I have a numpy array containing x variables and a y variable that I'd like to use to calculate coefficients on where each coefficient is between 0 and 1 and the sum of all the weights equals 1. How would I go about doing this in Python. I'm using Gekko currently and am only getting weights that are equal to 0 or a single feature with a weight of 1, and based on my knowledge of the data doesn't make sense. My actual data has over 100 features and 5k plus rows.
import numpy as np
from gekko import GEKKO
x = np.array([[15., 21., 13.5, 12., 18., 15.5],
[14.5, 20.5, 16., 14., 19.5, 20.5]])
y = np.array([55.44456011, 55.70023835])
# Number of variables and data points
n_vars = x.shape[1]
n_data = y.shape[0]
# Create a Gekko model
m = GEKKO()
# Set up variables
weights = [m.Var(lb=0, ub=1) for _ in range(n_vars)]
# Set up objective function
y_pred = [m.Intermediate(m.sum([weights[i] * x[j, i] for i in range(n_vars)])) for j in range(n_data)]
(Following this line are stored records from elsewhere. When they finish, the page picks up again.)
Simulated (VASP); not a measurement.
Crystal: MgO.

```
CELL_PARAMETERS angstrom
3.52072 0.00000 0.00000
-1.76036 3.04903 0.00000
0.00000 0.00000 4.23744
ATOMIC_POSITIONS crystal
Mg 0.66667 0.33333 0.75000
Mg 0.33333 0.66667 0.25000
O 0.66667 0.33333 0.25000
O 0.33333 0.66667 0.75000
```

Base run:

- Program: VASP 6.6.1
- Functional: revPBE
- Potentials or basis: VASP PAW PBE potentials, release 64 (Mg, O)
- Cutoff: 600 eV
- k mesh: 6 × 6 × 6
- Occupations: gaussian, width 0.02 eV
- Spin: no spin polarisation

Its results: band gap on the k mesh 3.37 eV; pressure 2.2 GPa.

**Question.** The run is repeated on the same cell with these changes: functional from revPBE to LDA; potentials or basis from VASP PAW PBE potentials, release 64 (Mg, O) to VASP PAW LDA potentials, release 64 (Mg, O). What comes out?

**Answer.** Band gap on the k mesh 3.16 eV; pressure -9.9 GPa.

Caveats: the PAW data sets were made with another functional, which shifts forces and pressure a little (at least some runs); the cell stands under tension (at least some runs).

objective = m.sum([(y_pred[i] - y[i]) ** 2 for i in range(n_data)])
m.Obj(objective)
# Constraint: sum of weights = 1
m.Equation(sum(weights) == 1)
# Set solver options for faster computation
m.options.SOLVER = 3 # Use IPOPT solver
m.options.IMODE = 3 # Set to optimization steady state mode
# m.options.APPENDEXE = 1 # Enable parallel computing
# Solve the optimization problem
m.solve(disp=False)
# Get the optimized weights
optimized_weights = [w.value[0] for w in weights]